This Millionaire Trader Revealed His EXACT Trading Strategy

This millionaire trader revealed the exact
trading strategy that he used to go from $9100 in 2013 to 1.4 million in 2018, the year after
that in 2019 his account size was at 4 million, and in 2021 his account size had increased
to 82 million dollars. In this video, we will reveal the exact strategy
and risk management that was used by this trader. Please leave a like on the video and subscribe
to the channel to help us create these free videos. Now that we have gotten that out of the way
let’s start! The trader that revealed his strategy and
was able to go from $9100 to 84 million is Kristjan Kullamagi, a self-funded and independent
trader.

Kristjan started in 2011 as a day trader. Like most new traders he blew up his account
4 times during the first 2 years of trading. However he would soon find a simple strategy
that allowed him to make millions by trading. Something that can sometimes be more important
than the strategy is the risk management you use when trading, so let’s first take a
look at what Kristjans position sizing and risk management strategy is.

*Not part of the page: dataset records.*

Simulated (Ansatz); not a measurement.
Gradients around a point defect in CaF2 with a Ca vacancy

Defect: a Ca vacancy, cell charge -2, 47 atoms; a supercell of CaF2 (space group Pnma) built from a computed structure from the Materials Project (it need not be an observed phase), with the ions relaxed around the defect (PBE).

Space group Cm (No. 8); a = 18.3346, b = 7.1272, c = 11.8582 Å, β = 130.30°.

Kristjan says that you should never have more
than 30% of a position held overnight. From this we can safely assume that most of
his positions are between 10 and 20% of the size of his account. Now that we know what his position size is,
let’s take a look at the risk that he takes per trade. Kristjan says that his risk per position ranges
from 0.25% to 1%. This means that if we assume an account size
of $100000, the average size of his positions will be between $10,000 and $20,000. This means that the amount of risk that he
takes per trade would be between $250 and $1000. However, Kristjan has stated that his risk
management strategy was a bit different when he had an account size of less than a few
million. When his account size was less than a few
million he had a higher risk between 0.5% and 1.5%. Kristjan has also said that in the very beginning
he risked even more than that, but that was because he didn’t have a good grasp of the
concept of risk management and position sizing. This means that the amount of risk you would
be taking with an account size of $100000 would be between $500 and $1500.

Now that we know exactly what his risk management
and position sizing strategy is, let's take a look at the trading strategy that he has
used to make a fortune. Kristjan uses a strategy that involves trading
break-outs. This means that he looks for big breaks in
the market when trading, an example of this would be a big spike or a big crash in the
price that breaks a previous formation in the chart. Kristjan has said the following about his
strategy: “If you study thousands of the biggest winning stocks over the past 100 years
they tend to move in stairsteps. Meaning that they will make a 20 to 50% move,
pull back and go sideways for a while, then make another move.

This is how most leading stocks act. So how can we find these setups? First, there needs to be a big move to the
upside between the last 1 to 3 months. This move will at least need to be 30% or
more. In fact, Kristjan says that he usually looks
for moves that are anywhere from 30 to 100% or more. after the big move, there will need to be
a pullback. This pullback will need to be followed by
a consolidation phase with higher lows and a tightening range, this phase of a sideways
market will usually last between 2 weeks and 2 months.

During this period the price of the asset
will bounce on and off the rising 10 and 20-day moving average, sometimes touching the 50-day
moving average. Kristjan says that it will look like the price
is surfing the 10 and 20-day Moving averages. The last step to making sure that the setup
is valid is to see a breakout out of the consolidation phase. Now let’s take a look at how Kristjan goes
about entering the trade. Kristjan will enter into the trade when the
price breaks out of the consolidation phase. To find the exact point of entry you can look
at the opening range highs of the 1-minute, 5-minute, or 1-hour candle. Based on this we will enter into the position. The stop loss will be placed at the low of
the daily candle. To make sure that the stop loss isn’t too
large we will also have to consider the range of the consolidation period. For example if the average true range of the
asset is 4.5% then the stop loss cannot be greater than 4.5%. Now that we know how to enter into the trade
let’s take a look at the exit strategy that is used.

Kristjan advises to sell 1 third to half of
the position after 3 to 5 days and then move the stop loss to break even. After doing so, a trailing stop loss equal
to the value of the 10 or 20-day moving average can be applied to the rest of the position. Whether you use the 10 or 20-day moving average
depends on how volatile the stock is, but Kristjan advises beginner traders to stick
to waiting for the first close below the 10-day moving average before exiting the position. Now let’s head over to tradingview and showcase
entries that can be made with the strategy. Kristjan mainly uses 4 indicators, 3 of which
are Moving average indicators and the last one is the volume indicator. We will show you how to get all of these indicators
even on a free tradingview plan.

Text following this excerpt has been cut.